Josip Rodin wrote:
Returning to the original problem, in my pool of two fail-over home servers I now have both of them set up with "status_check = none".
2.1.7 has some changes in proxy fail-over. The *first* packet that discovers that a home server is dead is no longer rejected. Instead, it fails over to the second home server. This makes proxying more robust.
My upstream proxy maintainers refuse to implement decent status checks, so I'm forced to do this for now. I can do a status check with an entry from a particular HL RADIUS that I happen to control, but that just creates a daisy-chain of SPoFs. :/ They insist that I not do anything like this, but that I set up my server so that it stubbornly tries their first server, then if that fails their second server, for each request.
That's stupid. It increases latency, bandwidth used, and decreases reliability. The Status-Server draft says that using Status-Server is preferable to the alternatives. Maybe they'll follow it once it becomes an RFC.

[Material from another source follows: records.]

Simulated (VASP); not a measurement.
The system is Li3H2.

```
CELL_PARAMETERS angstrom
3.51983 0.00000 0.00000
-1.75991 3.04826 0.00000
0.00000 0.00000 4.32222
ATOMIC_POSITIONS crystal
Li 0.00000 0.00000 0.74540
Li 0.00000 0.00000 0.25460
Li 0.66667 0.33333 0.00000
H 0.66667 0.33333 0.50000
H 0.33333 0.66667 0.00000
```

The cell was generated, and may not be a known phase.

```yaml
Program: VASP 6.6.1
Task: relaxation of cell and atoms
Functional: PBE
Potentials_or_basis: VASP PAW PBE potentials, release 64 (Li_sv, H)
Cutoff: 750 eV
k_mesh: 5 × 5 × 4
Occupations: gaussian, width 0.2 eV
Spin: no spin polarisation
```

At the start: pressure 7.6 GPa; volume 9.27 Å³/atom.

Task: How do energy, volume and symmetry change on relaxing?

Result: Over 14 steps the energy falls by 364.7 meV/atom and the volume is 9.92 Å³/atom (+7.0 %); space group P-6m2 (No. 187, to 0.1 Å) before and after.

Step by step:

Now, when a request comes through that gets discarded by the first proxy (because it itself times out on a random HL RADIUS), that one gets marked as a zombie. Strangely enough, my server keeps it marked as a zombie even after several minutes (long past any of the zombie_period and revive_interval periods I've kept in the configuration). My server keeps talking only with the second server which is in the 'alive' state, and ignores the zombie.
Hmm... the "zombie_period" timers depend on continued packet streams. If the NAS doesn't re-transmit packets, then it could stay zombie for a while. I'll have to take a look at that.
After re-reading proxy.conf comments, this actually looks logical - there is no kind of a status check that would unmark it as a zombie. revive_interval can resurrect it from the 'dead' state, but not from the zombie state. Also this part of the revive_interval comment is a bit confusing:
# As a result, we recommend enabling status checks, and # we do NOT recommend using "revive_interval". # # The "revive_interval" is used ONLY if the "status_check" # entry below is not "none". Otherwise, it will not be used, # and should be deleted.
So it's supposed to be a crutch only for people who *have* status checks, but not a crutch for those of us who do *not* have status checks.
Huh? That's not what it says. It says "revive_interval" is ONLY for people who have "status_check = none". i.e. no status checks.
What is a crutch for this situation? A cron job that keeps doing radmin -e 'set home_server state X Y alive'? :)
If you don't have status-checks, then the "revive_interval" should apply. If it's not being applied, that should be fixed. Alan DeKok.